How Not Working Can
Lead You to Resolve
As people who share stories and experiences with millions of people for a living, we have a special opportunity to offer some positive impact.
It’s no secret that things currently feel off-balance. We’ve made a lot of progress to bring equality and equilibrium to society and the workplace, but the fact is we’re still operating in a world where most of the decision makers, lawmakers, CEOs, CCOs, and other leaders are men. People with masculine traits are presented as the epitome of success.
As a female Creative Director with a heart for service, I’m inspired to help achieve gender balance at the top. The question is how.”
Although my title is Creative Director, a better description of what I do is Creator of Human Experiences. Everything I create is a product of connecting an audience with a relevant experience they willingly participate in. To be successful at that requires being able to step outside of myself to truly understand another's perspective.
Moreover, I have a burning desire to champion the women in my world and elevate them to their version of success. I get the opportunity to do this through a thriving women's network that I co-founded called The Broad Exchange. Our mission is to offer an exchange of information, resources, and perspective that will not only help us achieve success in the world, but encourage us to take action that is mutually beneficial to us all.

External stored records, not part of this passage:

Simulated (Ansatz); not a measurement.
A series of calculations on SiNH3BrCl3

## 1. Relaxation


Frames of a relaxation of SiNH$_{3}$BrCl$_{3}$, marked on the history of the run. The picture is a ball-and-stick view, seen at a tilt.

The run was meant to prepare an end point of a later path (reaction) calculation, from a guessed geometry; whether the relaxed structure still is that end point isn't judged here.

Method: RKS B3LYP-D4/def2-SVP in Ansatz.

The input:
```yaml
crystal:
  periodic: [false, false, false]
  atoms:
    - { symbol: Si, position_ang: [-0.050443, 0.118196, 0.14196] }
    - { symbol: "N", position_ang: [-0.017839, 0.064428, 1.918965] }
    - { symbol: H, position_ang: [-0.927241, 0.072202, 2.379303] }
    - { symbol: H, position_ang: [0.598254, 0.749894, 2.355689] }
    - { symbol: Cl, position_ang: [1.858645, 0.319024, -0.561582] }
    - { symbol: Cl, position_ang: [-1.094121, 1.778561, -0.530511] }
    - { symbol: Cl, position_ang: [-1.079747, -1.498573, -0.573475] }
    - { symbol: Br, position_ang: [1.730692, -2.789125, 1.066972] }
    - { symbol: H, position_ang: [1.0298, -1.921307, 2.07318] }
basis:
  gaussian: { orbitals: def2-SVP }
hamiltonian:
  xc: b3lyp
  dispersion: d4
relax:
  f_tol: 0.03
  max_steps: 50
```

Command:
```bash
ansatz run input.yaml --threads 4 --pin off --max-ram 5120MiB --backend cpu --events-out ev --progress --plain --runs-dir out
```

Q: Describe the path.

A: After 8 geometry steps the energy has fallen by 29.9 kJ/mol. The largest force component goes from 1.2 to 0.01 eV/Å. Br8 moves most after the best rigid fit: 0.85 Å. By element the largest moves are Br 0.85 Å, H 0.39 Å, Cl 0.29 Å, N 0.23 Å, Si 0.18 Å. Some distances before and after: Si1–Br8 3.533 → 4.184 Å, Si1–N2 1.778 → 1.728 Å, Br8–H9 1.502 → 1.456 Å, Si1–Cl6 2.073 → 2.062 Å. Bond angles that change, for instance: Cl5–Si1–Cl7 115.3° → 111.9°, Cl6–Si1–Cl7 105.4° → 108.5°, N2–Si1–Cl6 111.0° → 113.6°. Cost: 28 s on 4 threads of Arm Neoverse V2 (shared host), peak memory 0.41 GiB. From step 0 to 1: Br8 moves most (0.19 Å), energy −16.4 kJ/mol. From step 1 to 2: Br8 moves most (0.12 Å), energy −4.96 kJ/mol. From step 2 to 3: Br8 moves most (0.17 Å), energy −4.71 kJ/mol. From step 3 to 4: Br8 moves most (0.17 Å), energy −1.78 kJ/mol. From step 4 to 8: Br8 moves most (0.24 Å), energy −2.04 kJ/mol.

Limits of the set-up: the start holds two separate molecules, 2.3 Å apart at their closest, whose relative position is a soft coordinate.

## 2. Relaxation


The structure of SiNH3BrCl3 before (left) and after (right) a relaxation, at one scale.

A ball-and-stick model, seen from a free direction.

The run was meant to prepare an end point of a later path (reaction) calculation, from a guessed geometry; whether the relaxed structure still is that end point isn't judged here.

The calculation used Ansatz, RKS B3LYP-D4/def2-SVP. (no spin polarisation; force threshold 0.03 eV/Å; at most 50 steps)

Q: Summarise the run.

It's a lot to undertake, I know. There came a point last year where I was so overworked that my brain felt clogged and my well of inspiration was running dry. I reached a tipping point where I recognized that I needed space, time, and undistracted freedom to recharge – the often overlooked and under-appreciated "not working" part of life. And as someone who creates human experiences for a living, having experiences of my own needed to be a priority.
To top it off, I was exhausted by my work environment. I became increasingly aware of the overwhelming pressure not to just work hard, but to work constantly. Being seen felt more important than self-care. 70-80 hour workweeks were the norm. It was common to sacrifice paid leave to spend more time at work. And at “hot shops” it was becoming normalized to take a demotion when you start a new job “because the structure is different” there. Do that enough and you work your way right back down the corporate ladder. And all of this is happening under leaders we are supposed to be able to respect, trust, and look to for guidance on our way up. But the longer I’m in the advertising industry the fewer leaders I see that I’d ever want to be like–especially as a female. Yet it’s still such a mystery why there aren’t that many females at the top.
So, I took off.
I traveled and blogged my way across the United States with my husband, from Texas to Montana. We met friends and I immersed myself in connecting with people not always like me. Taking into consideration what's been happening politically and culturally, I strived to experience and understand their many different perspectives, cultures, and societies. My rule became to listen, to show compassion, and to not be so quick to judge. Amazingly, I soon became aware that everyone has the same desire. To be understood.
However, the recent events that have shaped our current political and cultural climate have been intense and too often focused on the individual, rather than the greater collective. We’ve seen–and not just in corporations, in Hollywood, in politics–a lot of selfish motives, restrictive silos, closed cliques, and a strong desire to force opinions on others. We are in an environment of polarization, with the loudest or most offensive voices getting the final say. And it is the same in the advertising industry. The loudest, fiercest voice usually wins, creating conflict is a common path to getting ahead, and any traits that smell of vulnerability leave a person feeling exposed. In an industry where understanding and lifting each other up should be part of the job, it’s every person for himself.
While it’s true that many are thriving from it, many others–me included–are so exhausted that creating positive change is daunting. Why? Because what's missing in all of this is permission to show patience, compassion, and a softer side of ourselves. But to do so could be just what we need to create a better equilibrium of energy around how we converse with each other.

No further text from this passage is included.